Port of Bata in Equatorial Guinea, which the U.S. is trying prevent from becoming a Chinese military base on the Atlantic Ocean.
/ December 12, 2021
By Richard Fisher
The Biden Administration was concerned enough about China’s potential to establish an Atlantic Ocean military base/port in Equatorial Guinea that it dispatched Principal Deputy National Security Advisor Jon Finer to the African nation.
“Classified” intelligence that China is seeking, perhaps in the port of Bata, its “first permanent military presence on the Atlantic Ocean” that raises “the prospect that Chinese warships would be able to rearm and refit opposite the East Coast of the U.S. [United States],” according to a Dec. 5 report in the Wall Street Journal.
U.S. intelligence agencies apparently have been monitoring Chinese interest in having a military base in the Equatorial Guinea since 2019.

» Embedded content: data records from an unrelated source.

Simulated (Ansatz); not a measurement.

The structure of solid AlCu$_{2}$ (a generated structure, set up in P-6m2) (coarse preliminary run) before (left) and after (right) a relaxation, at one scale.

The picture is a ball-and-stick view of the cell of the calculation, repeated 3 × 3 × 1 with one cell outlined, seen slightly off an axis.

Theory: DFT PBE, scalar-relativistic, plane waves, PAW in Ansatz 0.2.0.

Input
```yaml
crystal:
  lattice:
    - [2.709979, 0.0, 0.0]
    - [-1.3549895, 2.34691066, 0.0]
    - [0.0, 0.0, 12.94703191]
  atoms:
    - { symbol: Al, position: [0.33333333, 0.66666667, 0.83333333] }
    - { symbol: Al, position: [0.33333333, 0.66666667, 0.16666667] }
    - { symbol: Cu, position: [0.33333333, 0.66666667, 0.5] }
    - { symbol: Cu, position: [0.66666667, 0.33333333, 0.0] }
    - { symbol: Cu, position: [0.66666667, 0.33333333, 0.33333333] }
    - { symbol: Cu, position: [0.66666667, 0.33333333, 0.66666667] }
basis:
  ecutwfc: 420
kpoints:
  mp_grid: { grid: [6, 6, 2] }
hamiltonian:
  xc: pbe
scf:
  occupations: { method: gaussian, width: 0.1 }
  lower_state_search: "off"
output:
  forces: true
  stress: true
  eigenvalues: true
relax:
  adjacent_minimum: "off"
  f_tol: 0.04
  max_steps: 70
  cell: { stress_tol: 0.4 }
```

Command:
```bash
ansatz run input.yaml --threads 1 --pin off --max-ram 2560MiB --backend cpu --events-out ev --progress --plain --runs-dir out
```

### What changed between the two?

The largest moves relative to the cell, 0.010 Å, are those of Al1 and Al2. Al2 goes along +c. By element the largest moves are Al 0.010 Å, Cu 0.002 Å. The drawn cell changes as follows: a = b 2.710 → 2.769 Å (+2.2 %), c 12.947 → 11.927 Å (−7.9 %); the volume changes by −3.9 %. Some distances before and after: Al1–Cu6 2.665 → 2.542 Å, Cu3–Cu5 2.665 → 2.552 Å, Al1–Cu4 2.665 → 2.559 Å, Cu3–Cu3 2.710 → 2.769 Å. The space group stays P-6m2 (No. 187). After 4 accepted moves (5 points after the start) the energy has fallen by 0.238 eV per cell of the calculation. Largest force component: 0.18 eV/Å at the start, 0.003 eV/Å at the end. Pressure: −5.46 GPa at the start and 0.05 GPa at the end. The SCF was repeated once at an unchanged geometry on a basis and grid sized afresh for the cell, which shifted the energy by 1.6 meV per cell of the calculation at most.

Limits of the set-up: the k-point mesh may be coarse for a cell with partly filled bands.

In its final days the Trump Administration also delivered a message of concern, but the government of President Teodoro Obiang Nguema Mbasogo did not responded positively.
The Biden Administration apparently delivered a more nuanced message that Equatorial Guinea could continue its large economic relationship with China but that the U.S. requested that it not come to include a military basing relationship.
This issue arises in the wake of Chinese Communist Party leader Xi Jinping’s video address to the Nov. 29-30 8th Ministerial Conference of the China-Africa Cooperation Forum held in Senegal.
China has been Africa’s largest trading partner since 2009, has invested in about 100 port projects in Africa and since 2018 has included all African states save one in its China-Africa Defense Forum, making China the most dominant foreign influence in Africa.
China wants Africa to align with its anti-democratic values.